Just things I've seen and learned and thought.

Tuesday, November 29, 2011

This World Has Nothing.

After Jesus, I most admire Job in the Bible.  People always refer to the patience of Job, but really...I would say the FAITH, ENDURANCE and PERSEVERANCE of Job.  I feel like a whiner when I remember the story of Job and all that he endured during his life.  He was stripped of everything, yet he was a faithful servant.  He never forgot that his life wasn't about him.  Had he made that mistake, he probably would have gone insane long before his death.  Today I am reminded that if God were to take everything away from me...I would be okay. Because this world has nothing for me.  My life isn't about me.  I HAVE to remember that and keep that perspective.  Life gets tough and hard things happen, but if you have the right perspective and the correct understanding of God's purpose in your life...life's trials aren't so tough anymore.  Because God is greater than all of that.

I am thankful, grateful, and on my knees before you Lord.  You are the Lord of my life.  I am not. I need you and want you.  Please consume me in every place.  I am so imperfect and never know what to do.  Please be my thoughts, decisions, and heart.  I love you.  In Jesus' name, Amen.

Sunday, November 20, 2011

And So It Begins.


And so begins my journey...


I am waiting to get my acceptance letter from Sydney.  Anxiously waiting.  Meanwhile, I'm praying praying and praying some more.  This is God's business because I don't know what I'm doing, why I'm doing it, or how to do it.  I'm so excited for my Lord to receive so much glory from all of this.  That's all I want out of it really.  My work, heartache, and frustration does not matter the least bit if God's purpose is being set in motion through it.

Friday, November 4, 2011

When Prayers Become A Reality.

Wow.  I was really asking for it from my last post.  I was basically asking God to help me become a servant that would go through anything just to have the opportunity to bring glory to His name.  Let this be a lesson that if you ask for it, you had better be ready to receive it!

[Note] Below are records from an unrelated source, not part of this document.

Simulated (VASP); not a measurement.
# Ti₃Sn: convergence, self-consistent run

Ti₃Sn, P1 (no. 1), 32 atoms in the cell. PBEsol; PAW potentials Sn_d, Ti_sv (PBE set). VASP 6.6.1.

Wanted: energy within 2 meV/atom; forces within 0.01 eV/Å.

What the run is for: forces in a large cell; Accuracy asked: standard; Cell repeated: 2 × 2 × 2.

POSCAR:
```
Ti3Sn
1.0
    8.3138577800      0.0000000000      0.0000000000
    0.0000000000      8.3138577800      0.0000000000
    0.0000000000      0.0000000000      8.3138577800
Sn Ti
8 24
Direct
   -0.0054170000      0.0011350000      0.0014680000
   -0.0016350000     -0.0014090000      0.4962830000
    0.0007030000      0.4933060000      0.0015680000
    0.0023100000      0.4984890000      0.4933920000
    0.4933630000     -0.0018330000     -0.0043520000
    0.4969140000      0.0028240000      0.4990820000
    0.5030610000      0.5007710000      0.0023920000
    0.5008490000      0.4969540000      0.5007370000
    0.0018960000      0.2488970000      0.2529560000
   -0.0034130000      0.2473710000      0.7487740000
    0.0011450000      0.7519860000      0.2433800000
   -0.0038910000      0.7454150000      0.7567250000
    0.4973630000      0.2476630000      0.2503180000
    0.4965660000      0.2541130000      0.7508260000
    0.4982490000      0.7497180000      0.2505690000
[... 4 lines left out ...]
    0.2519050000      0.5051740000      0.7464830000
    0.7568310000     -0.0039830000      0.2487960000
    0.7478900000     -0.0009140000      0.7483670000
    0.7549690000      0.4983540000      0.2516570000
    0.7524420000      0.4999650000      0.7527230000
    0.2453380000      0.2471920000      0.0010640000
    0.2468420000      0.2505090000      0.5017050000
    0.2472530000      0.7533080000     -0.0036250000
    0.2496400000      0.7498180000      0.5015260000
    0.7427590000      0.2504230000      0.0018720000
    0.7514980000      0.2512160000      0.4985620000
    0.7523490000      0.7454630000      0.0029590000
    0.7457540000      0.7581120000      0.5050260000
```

There are difficult seasons in our lives, but we MUST remain under and endure the pain and suffering.  It is for a greater purpose that we may never understand as long as we live on this planet.  But we can rest in the fact that our suffering is never in vain.

In this season of trial, I want to confess that I am in love with my God.  I delight in my sufferings because my relationship with God grows closer and stronger.  I am made new through it all.  He is making me new.

Dear God, I love you.  Please, do not delay.  I need you.  I need you every hour.  I count everything a loss, but to know You is my gain.  You are my comforter, healer, and savior.  In Jesus' name, Amen.